Google is turning more and more into a "pay to play" type of thing, only leaving the door open for someone who isn't as greedy and no intentions of going public and keep things obscure to come in and take them out.
| 2:40 pm on Dec 9, 2005 (gmt 0)|
|Moreover, I would like to mention that if it does happen that we cannot analyse a website for any reason, it will not have an adverse affect on your Quality Score. In these instances, the website will simply not be taken into account as a determining factor. |
This raises a few questions:
Is this new factor in QS simply a potentially negative one? (e.g. it has a max score of 1 and you will be scored as 1 unless they find something to decrease it)
Or is it a case of being able to have positive and negative effects (e.g. the average score is 1 but you can have a higher or lower one - in the case of them not being able to analyse your page, you get a score of 1 (not adverse but not positive either))
How big a change this all is boils down to how far the relevance algorithm goes. Where is the algorithm on the spectrum of a few simple quality checks to a full scale search engine-style algorithm?
From Inside Adwords:
|Advertisers who are providing robust and relevant content will see little change. However, for those who are providing a less positive user experience... |
The wording of this quote and the one above might suggest that the algorithm is closer to the quality check end of the spectrum but I would not bet my livelihood on that!

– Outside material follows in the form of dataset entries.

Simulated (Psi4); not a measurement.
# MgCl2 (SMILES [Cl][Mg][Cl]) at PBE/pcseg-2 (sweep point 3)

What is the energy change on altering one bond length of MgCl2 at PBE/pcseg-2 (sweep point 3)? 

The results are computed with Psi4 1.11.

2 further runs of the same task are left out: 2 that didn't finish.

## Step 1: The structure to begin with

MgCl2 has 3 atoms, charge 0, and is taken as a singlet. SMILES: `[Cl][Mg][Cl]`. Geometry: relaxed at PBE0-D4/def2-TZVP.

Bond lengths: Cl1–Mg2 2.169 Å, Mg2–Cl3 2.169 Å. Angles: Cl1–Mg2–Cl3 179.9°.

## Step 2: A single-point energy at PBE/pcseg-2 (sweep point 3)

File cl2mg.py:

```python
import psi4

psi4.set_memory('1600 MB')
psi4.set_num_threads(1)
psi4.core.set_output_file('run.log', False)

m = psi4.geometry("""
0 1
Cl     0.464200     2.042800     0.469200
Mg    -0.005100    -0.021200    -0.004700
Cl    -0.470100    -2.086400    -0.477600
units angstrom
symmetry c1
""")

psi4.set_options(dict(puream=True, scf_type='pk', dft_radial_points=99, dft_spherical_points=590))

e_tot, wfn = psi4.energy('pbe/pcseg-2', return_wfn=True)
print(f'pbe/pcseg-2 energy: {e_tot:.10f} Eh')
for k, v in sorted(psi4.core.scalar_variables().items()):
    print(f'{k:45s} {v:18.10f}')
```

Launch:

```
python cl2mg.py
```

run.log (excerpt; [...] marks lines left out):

| 3:05 pm on Dec 9, 2005 (gmt 0)|
That is the stupidest thing I have ever heard. What if you have a landing page that rocks on conversions and they don't like it? You have to then pay more to keep it at the same level or lose rank. I am so sick of Google thinking they know what everybody is thinking. They are so arrogant. They are trying to dictate to us the way are sites need to look. They already do it in organic and now PPC. If I want to buy a TV there is a list of things I canít do but other than that I can make the stupidest commercial I want and as long as I pay the fee my ad runs when and where I want it.
| 3:11 pm on Dec 9, 2005 (gmt 0)|
|I am so sick of Google thinking they know what everybody is thinking. They are so arrogant. They are trying to dictate to us the way are sites need to look. |
This needs to be repeated, it was good.
| 3:12 pm on Dec 9, 2005 (gmt 0)|
Exactly, why wouldn't they go by your cost per conversion as well?
I had great cost per conversions with most of the keywords they want $1.00-$5.00 per click now (as of yesterday)! Wouldn't they put one and one together, and realize if I had a really great conversion rate, then my landing page must be relavant!
This makes me sick.
| 3:18 pm on Dec 9, 2005 (gmt 0)|
it'd be good if you could possibly shed some light on this if you can.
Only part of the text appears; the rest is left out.